Math, asked by mehaqshaik, 2 months ago

Prove that
(1+tan²A)+(1+1/tan²A)=1/sin²A-sin⁴A.​

Answers

Answered by sharanyalanka7
4

Answer:

Step-by-step explanation:

To Prove :-

\left(1+tan^2A\right)+\left(1+\dfrac{1}{tan^2A}\right)=\dfrac{1}{sin^2A-sin^4A}

Solution :-

Taking L.H.S :-

\left(1+tan^2A\right)+\left(1+\dfrac{1}{tan^2A}\right)

=\left(1+(tanA)^2\right)+\left(1+\bigg(\dfrac{1}{tan^2A}\bigg)^2\right)

We know that "tanA = sinA/cosA"

=\left(1+\bigg(\dfrac{sinA}{cosA}\bigg)^2\right)+\left(1+\left(\dfrac{1}{\dfrac{sinA}{cosA}}\right)^2\right)
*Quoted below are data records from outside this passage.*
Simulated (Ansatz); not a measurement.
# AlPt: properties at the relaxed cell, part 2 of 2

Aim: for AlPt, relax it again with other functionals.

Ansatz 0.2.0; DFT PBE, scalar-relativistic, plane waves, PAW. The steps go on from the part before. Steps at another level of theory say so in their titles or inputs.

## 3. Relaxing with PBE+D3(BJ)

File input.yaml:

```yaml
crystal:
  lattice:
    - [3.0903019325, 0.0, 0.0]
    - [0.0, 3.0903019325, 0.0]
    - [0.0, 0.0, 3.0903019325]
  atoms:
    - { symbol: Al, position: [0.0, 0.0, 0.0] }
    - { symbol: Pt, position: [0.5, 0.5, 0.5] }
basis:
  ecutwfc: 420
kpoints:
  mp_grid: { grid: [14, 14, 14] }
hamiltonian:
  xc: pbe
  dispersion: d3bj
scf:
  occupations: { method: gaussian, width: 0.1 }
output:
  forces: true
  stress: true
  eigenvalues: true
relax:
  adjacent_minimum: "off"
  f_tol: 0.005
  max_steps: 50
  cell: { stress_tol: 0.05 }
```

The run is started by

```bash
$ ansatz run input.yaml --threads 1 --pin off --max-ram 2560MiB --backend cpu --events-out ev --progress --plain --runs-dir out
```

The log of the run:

= 1+\dfrac{sin^2A}{cos^2A}+1+\dfrac{cos^2A}{sin^2A}

= \dfrac{cos^2A+sin^2A}{cos^2A}+\dfrac{sin^2A+cos^2A}{sin^2A}

We know that "sin^2A+cos^2A = 1"

=\dfrac{1}{cos^2A}+\dfrac{1}{sin^2A}

Taking L.C.M :-

= \dfrac{sin^2A+cos^2A}{cos^2A\times sin^2A}

We know that "sin^2A+cos^2A = 1"

=\dfrac{1}{cos^2Asin^2A}

From the trigonometric identity " sin^2A+cos^2A=1"

We can write "cos^2A = 1 - sin^2A"

=\dfrac{1}{(1-sin^2A)sin^2A}

=\dfrac{1}{sin^2A-sin^4A}

= R.H.S

Hence, L.H.S = R.H.S.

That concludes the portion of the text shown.